Contact: Ludovic Thomas, Stéphan Plassart.
Time-sensitive networks are used for safety-critical systems in planes, satellites or even power plants. Their significance has been increasing over the years and they are now used in many more applications, ranging from autonomous cars, automated manufacture (industry 4.0) to 5G backbone networks. While traditional public networks aim at improving the mean service performances (mean ping, mean throughput), time-sensitive networks provide guarantees for the worst case (e.g. guarantee of a maximal latency, guarantee of a minimal throughput, guarantee of no loss, …).
To validate this guarantees and obtain the certification of the system from the certification authorities, performance bounds such as end-to-end latency and buffer occupation are obtained with deterministic analysis tools, based on Network Calculus [1]. The LCA2 laboratory of EPFL has developed several tools based on Network Calculus for computing performance bounds of time-sensitive networks.
Time sensitive networks are made of transmission links and switches. If several packets are waiting to be transmitted by a switch on the same transmission link, the output port of the switch often selects the next packet to be served based on a first-come, first-served principle. This FIFO scheduling (First-In, First-Out) is the most prominent technology today in time-sensitive networks because it is easy to implement.
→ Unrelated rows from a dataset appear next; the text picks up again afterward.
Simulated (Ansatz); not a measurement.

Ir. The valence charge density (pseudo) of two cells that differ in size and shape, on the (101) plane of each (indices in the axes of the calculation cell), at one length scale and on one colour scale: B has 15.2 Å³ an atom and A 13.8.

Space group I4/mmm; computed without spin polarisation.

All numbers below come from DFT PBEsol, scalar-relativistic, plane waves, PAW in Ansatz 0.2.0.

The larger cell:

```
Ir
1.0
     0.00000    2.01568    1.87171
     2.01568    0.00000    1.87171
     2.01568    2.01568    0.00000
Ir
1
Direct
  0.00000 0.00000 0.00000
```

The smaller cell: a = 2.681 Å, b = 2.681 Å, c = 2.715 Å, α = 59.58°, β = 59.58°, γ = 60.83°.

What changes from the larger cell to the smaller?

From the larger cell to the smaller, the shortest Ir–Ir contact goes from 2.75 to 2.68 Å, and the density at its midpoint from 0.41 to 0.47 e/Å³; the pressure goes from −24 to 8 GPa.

But the FIFO scheduling policy has one serious drawback: it does not always guarantee the stability of the network. When a network becomes unstable, the latency of the network diverges, congestion occur and packets are lost. This can have catastrophic consequences for the people in the plane, in the car, etc. One might think that the instability can be prevented as long as the load (defined as the ratio between the input traffic and the throughput capacity) is below 100%. This is unfortunately not the case with the FIFO policy. Two papers from Andrews [2,3] show that for any load (even as close to 0 as desired), there exists at least one network that is unstable at this load. This seminal result has serious consequences for the design of time-sensitive networks.
The goal of the project is to validate that the networks proposed by Andrews are indeed unstable. A first goal will be to use the LCA2 analysis tools on the Andrews’ networks and to check that they all conclude to the absence of latency bounds. Depending on the evolution of the project, a second goal could be to use a Discrete Event Simulator (DES) such as ns-3 or INET on the Andrew’s networks and to validate that the simulations diverge.
Profile: Good knowledge of computer networks, programming skills using e.g. Python. Other Languages (C++, Java) are a plus.